WVU running back impresses
MORGANTOWN, W.Va. — Shawne Alston is making believers out of everyone these days.
Working through doubts of being productive in West Virginia's offense, Alston continues to change the perception people have of him.
“Every day is an audition when you're going out to practice,” Alston said. “You just have to go out and compete with the people in the backfield but also make them better as you're making yourself better, too.”
Count coach Dana Holgorsen's perception as changed.
Alston, a senior-to-be running back, has impressed this spring and is showing he can be an every-down back.
“Shawne Alston looked as good as I (have) ever seen him,” Holgorsen said after Sunday's scrimmage. “He is hard to tackle.
“Last spring, we didn't get anything out of him. (During) camp, we didn't get anything out of him. And the first five games of the year, we didn't get anything out of him. As the season went on, he became more healthy.”
The doubts about Alston stretch back to December 2010, when he was rear-ended by a drunk driver over Christmas break. Alston suffered whiplash, and it left his football career in limbo.
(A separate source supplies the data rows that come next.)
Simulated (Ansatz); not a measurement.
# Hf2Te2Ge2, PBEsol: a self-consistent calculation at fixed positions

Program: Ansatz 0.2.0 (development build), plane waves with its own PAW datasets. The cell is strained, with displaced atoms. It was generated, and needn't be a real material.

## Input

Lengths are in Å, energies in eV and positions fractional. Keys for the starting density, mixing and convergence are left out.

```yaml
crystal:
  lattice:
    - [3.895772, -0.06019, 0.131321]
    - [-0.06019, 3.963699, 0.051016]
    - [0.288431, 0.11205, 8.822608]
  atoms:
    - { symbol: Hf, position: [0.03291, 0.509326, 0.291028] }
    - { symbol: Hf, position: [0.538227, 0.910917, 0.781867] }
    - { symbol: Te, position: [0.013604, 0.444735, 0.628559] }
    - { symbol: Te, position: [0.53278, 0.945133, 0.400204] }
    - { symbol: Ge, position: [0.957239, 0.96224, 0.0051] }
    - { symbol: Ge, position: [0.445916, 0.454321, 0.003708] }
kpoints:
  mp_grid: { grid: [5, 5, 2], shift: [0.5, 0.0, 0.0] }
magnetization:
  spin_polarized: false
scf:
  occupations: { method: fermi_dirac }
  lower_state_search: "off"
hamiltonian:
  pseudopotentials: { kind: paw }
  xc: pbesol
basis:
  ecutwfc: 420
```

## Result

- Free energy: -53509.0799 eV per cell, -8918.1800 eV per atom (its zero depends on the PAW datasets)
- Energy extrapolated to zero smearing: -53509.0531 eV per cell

Alston tried to return in spring 2011, but neck pain returned after a few days of contact. He tried again in fall camp, but after four days, he again was relegated to the sidelines.
He continued to stay involved in meetings and taking mental reps during practice, but he still wasn't healthy enough to get on the field.
He tried to remain positive and was able to return during the season.
“I was ... doing everything I was supposed to do,” Alston said, “and it just didn't work the way it was supposed to so I lost a little bit of faith. The training staff, coaches and players did a good job of keeping my spirits up, and I just kept working hard.”
Holgorsen's offense traditionally relies on “quick-twitch” runners — small backs with quickness. But Alston stands 5-foot-11, weighs 235 pounds and is easily the slowest of the team's running backs.
West Virginia found a place for him as a change-of-pace back, providing power to a work-in-progress running game.
He made his mark against Rutgers when heavy snowfall and a slick field made a runner's quickness irrelevant. Alston rumbled for 110 yards and a touchdown.
Alston capped his season with 77 yards and two touchdowns on 20 carries in the Orange Bowl.
Now, with last season's top rusher Dustin Garrison out this spring, Alston sits atop the depth chart and has shown Holgorsen that he can carry the load. Despite not fitting the traditional mold, Alston's able to produce and provide a power option in the Mountaineers' air-oriented offense.
In reality, he's just grateful to be on the field. Alston, who will be starting graduate studies next school year, realizes how much football means to him.
“I think the biggest thing is just don't take things for granted,” Alston said. “There was a point last year where I thought I would never be able to play again. So when you get out there and play, play like every down is your last and don't leave anything on the field because everybody doesn't have the opportunity to play.”
Josh Sickles is a freelance writer.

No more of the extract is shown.